Finally, after some years of search, I was able to locate and order a copy of Murray Sayle’s 1960 novel “A Crooked Sixpence” which has been repeatedly praised as ‘the best novel on journalism ever’.

Googling Sayle, by the way, produces a plethora of interesting results. He’s an Australian journalist who, after some time at Fleet Street, worked as foreign and war correspondent and lived for many years in Japan. Contributed a lot to London Review of Books and other quality publications.

His 1972 Sunday Times report on a bloody incident in Northern Ireland’s Derry, where British paratroopers killed 13 unarmed civilians, was censored after the lord chief justice’s intervention with the paper’s editor, and only turned up years later to play a decisive role in a 2002 inquiry on the event.

In a very renowned piece for New Yorker in the year 1995 Sayles successfully challenged the established view that the mass-slaughter of Hiroshima and Nagasaki ended WW II.

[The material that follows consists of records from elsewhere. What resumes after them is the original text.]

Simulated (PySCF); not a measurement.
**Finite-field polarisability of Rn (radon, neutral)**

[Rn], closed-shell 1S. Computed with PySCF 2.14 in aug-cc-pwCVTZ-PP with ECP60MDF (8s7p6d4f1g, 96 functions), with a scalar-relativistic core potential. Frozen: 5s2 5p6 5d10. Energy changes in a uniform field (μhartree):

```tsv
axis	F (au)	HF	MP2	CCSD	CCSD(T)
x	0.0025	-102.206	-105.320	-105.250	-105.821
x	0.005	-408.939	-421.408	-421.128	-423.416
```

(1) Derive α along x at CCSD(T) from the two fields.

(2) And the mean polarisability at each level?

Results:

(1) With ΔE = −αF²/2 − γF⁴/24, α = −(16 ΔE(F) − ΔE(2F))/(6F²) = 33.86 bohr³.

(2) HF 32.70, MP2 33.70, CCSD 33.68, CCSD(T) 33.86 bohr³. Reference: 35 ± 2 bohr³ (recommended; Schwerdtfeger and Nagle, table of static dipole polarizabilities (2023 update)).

Now the veteran correspondent has returned to Australia.

Oh, and his novel is so difficult to obtain because of a libel suit issued by the paper he is portraying and probably – I will see – satirizing in it, News of the World. As novelist Amanda Craig put it, “Journalists claim to support free speech, and some do: but they are also among the first to suppress it if their own behaviour comes under fire.”